WHAT IS FAIR TRADE?

Fair trade has become as trendy as a caramel macchiato. It’s the label both companies and consumers want to wear. But fair trade is a cause being fought on many fronts and the idea that laid its foundation is getting lost in the politics of the movement. This grass roots campaign turned marketing engine is more than a price or a label. It’s a system created to ensure that farmers are paid for their crop. Although a higher price is one aspect of the system helping to meet this goal, it is not the only thing that defines fair trade.

Coffee is the second-highest traded commodity in the world and fifty percent of it is grown on small family farms. In America alone 2.3 billion pounds of coffee is consumed each year and for every daily coffee drinker there is a worker that depends on the crop for his or her livelihood. But the majority of small family farmers are living in poverty. They don’t have the money or the means necessary to transport their crop from their mountain-growing communities to their local market. They must rely on local middlemen to buy their crop from them. Forced to sell at rock-bottom prices with no other means of income and no other option to exhaust, the small coffee farmer gets stuck in a cycle of dependency that becomes impossible to break. Fair trade gives farmers another way to sell their coffee and companies a better way to buy their coffee. It seeks to shorten the trade route from farmer to roaster by cutting out unnecessary channels. Instead of importers buying their coffee through brokers, exporters, and middlemen, they can purchase directly from small farm cooperatives. These democratic organizations are made up of small coffee farmers whose farms have been Fair Trade Certified. Their coffee is sold through these cooperatives and the money is funneled back through to them. So the farmer is guaranteed to make a profit and companies are guaranteed that the price they are paying is going back to the communities in which their coffee is grown.


OUR VISION FOR FAIR TRADE and SUSTAINABILITY

The idea behind fair trade coffee involves paying farmers a "fair" price for the coffee they hand pick and bring to market. The price we pay for fair trade coffee is most often above the market price for that coffee. The majority of the difference is what goes directly to the farmers which is anywhere between 10 to 18%. Unfortunately, this system is not without its limitations. Namely with coffee farmers. Farmers have to pay to have their crop fair trade certified and we have to pay to certify that the coffee is fair trade. That is money that does not make it to the coffee farmer.

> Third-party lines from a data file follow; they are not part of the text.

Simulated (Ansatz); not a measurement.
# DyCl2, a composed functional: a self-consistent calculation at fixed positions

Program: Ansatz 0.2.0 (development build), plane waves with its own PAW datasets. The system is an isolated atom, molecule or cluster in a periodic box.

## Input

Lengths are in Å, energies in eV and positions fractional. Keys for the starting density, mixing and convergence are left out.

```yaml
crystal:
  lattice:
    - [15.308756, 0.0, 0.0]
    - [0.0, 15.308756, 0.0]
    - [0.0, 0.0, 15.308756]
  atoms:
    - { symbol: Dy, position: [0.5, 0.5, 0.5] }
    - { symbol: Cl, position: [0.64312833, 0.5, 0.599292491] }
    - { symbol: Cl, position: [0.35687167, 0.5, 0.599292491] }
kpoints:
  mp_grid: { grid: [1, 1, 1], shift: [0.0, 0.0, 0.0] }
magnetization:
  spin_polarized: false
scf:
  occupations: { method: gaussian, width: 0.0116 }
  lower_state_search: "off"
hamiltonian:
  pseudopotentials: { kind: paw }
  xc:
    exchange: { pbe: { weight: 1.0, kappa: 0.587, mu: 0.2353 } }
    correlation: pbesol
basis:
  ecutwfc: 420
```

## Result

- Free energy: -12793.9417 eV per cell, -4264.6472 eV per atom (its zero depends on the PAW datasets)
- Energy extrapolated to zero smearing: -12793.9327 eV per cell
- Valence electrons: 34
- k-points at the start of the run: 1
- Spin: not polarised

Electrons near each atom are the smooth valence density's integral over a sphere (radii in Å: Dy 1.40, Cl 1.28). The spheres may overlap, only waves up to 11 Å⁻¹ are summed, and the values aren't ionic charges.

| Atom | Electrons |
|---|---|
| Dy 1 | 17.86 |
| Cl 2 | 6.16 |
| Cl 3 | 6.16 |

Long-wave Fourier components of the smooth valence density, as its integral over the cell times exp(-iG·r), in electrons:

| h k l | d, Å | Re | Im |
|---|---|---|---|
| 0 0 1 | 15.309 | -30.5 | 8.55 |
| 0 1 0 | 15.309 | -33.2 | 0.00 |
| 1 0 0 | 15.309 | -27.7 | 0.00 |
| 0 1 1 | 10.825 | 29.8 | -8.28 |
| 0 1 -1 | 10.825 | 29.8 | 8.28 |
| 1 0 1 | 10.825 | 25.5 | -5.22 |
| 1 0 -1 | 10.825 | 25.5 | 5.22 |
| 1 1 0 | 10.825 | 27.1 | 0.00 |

Additionally, in times where the coffee market has prices that hover close to the fair trade guaranteed price of $1.23 / lb. Farmers that have crops set for fair trade offer their coffee on the open market to try to get a higher price. While we want to see the coffee farmer make as much money possible, this practice lowers the available fair trade coffee on the open market and artificially driving the price higher. The coffee grower does not see the additional money created by the supply/demand economics and thus defeats the purpose of premium based fair trade pricing.

To correct this problem, we are in the process of creating two new programs within our company, one simple and one much more involved. Our simple plan is to identify coffee growing regions our coffee comes from and setup an economic assistance program in those regions that support the farmer directly. While we are still working on the logistics, this program would take a percentage of our green coffee buying dollars and invest it back into these economically challenged areas. We hope to have program in place by early 2010.  in the mean time we have committed our selves to helping the farmers by blendiing all of our coffees with Fair Trade/Organic coffees. This allows (though limited) us to immediately help those who need it most.

We have partnered with organizations like Grower's First (www.growersfirst.org) in the past. Our partnership will help in creating a buying COOP that works with individual growers in very rural areas of Mexico, Nicaragua, Honduras, and Ethiopia. That coop will be responsible for economic development via small loans, agricultural assistance with organic certification, processing assistance and ultimately assistance in selling the coffee of which we will be a buyer.

The unique factor driving this endeavor is equipping the coffee farmers with tools and skills that make their coffee more valuable on the commercial market. Additionally, we will be able to trace the coffee from the individual farm all the way through to the cup of coffee our customers enjoy, a huge selling point that is needed but not provided with almost all coffee today.

Eventually, as our company grows, we would like to move away from fair trade coffee completely and into a more hands on role like our partnership with Grower's First and the economic development programs. Until then, we continue to use only fair trade certified coffee as available on the market.